Backup¶
For Pelle users: Changed procedures for NEW Gorilla storage versus OLD Crex storage
For projects on crex a project directory had the default content
- nobackup
- private
and everything except what was in 'nobackup' was backed up according the the backup processes.
In gorilla the default content is instead:
- backup
- private
And only what is in the 'backup' directory is backed up according to the backup processes.
Bianca storage works as before.
A backup allows one to restore his/her data after it has been (accidentally) lost.
This page describes how UPPMAX does backups.
All folders have a backup, except those in a folder called nobackup.
While UPPMAX systems may have backup, these are not designed to act as the sole repository of primary data, e.g. raw data or originals.
The PI is the main responsible person
A PI and his/her academic institution are ultimately responsible for his/her data.
We recommend PIs to maintain a primary copy of their data on a system they control, when possible.
If not, ensure that collaborators can only use the data in a responsible way. See the best practices on an UPPMAX filesystem
How can I access my backups?¶
Contact UPPMAX support and ask for help. Provide as much information as possible, especially directory and file names.
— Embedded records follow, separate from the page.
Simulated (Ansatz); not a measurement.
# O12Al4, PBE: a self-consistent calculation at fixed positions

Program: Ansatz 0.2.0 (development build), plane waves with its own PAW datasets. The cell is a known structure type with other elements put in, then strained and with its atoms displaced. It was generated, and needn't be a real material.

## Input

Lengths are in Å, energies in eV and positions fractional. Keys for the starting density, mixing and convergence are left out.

What is the UPPMAX backup procedure?¶
At Pelle¶
At Pelle cluster just the backup folder has backup, such as
| Folder | Example | Description | Backed up | Not backed up |
|---|---|---|---|---|
/home/[username] |
/home/sven |
Your home folder | Everything | No exception! |
/proj/UPPMAX2025-2-262 |
/proj/uppmax2025-2-262 |
UPPMAX projects | backup |
All other folders |
At Bianca and long-term storage clusters¶
All folders on Bianca and long-term storage have a backup, except those in a folder called nobackup,
such as:
| Folder | Example | Description | Exceptions |
|---|---|---|---|
/home/[username] |
/home/sven |
Your home folder | No exception! |
/proj/sensYYYYXXX |
/proj/sens2016001 |
Sensitive data project | Folders named nobackup |
/proj/NAISSYYYY-X-ZZ |
/proj/naissYYYY-4-ZZ |
Sensitive data project | Folders named nobackup |
/proj/sllstoreYYYYXXX |
/proj/sllstore2017096 |
SciLifeLab Storage | Folders named nobackup |
/proj/uppoff20YYXXX |
/proj/uppoff2021003 |
UPPMAX offload storage | Folders named nobackup |
Additionally, your home folder has snapshots taken, which take place more often and can be recovered yourself. See the UPPMAX documentation on snapshots.
UPPMAX performs an incremental backup with 30 day retention.
This means:
- After 30 days: your data is irretrievably gone
- Until 30 days: you can get your data back. If you've edited data, there is change you may be able to retrieve the newest version
What determines if a newly-edited file gets a backup?
- The duration of the change persisting. For example, a file that is created and deleted within a day is unlikely to get a backup. The longer the change persisted, the likelier it is to have its latest version in the backup
- The workload of the backup service is low. The lower the workload of the backup service, the likelier it is you have more recent versions of your files in a backup
The backup service works best when it can keep up with the changes on files that have a backup.
One important way to help work the backup service, is to put intermediate/temporary data in a directory that is not backed up.
What should I put in directories with backup?¶
Irreplaceable data that you are not actively working on.
What are examples of irreplaceable data?
Examples of irreplaceable data are:
- Raw/unprocessed measurements, which cannot be reproduced from a script
- Scripts for your analysis
Why should I not work actively on my data in a regular folder?
The backup mechanisms cannot keep up with large amounts of files changing on a rapid basis.
What should I put in directories without backup?¶
Reproducible/intermediate data that you are actively working on.
The backup mechanisms cannot keep up with large amounts of files changing on a rapid basis.
How robust is UPPMAX storage?¶
The hardware setup of UPPMAX storage is robust and unlikely to be the cause of lost data.
How is the hardware set up?
All UPPMAX storage systems use RAID technology to make storage more robust through redundancy.
This means that two or more disks must fail in the same 'RAID volume' before there is a risk of data loss, which has a rather low chance.
Still, this does not protect against disasters, e.g. a fire in the computer hall.
To take this into account, backups are sent off-site to either KTH or LiU, depending on the storage system.
This setup, however, does not protect against user error (e.g. removing all files in your project directory).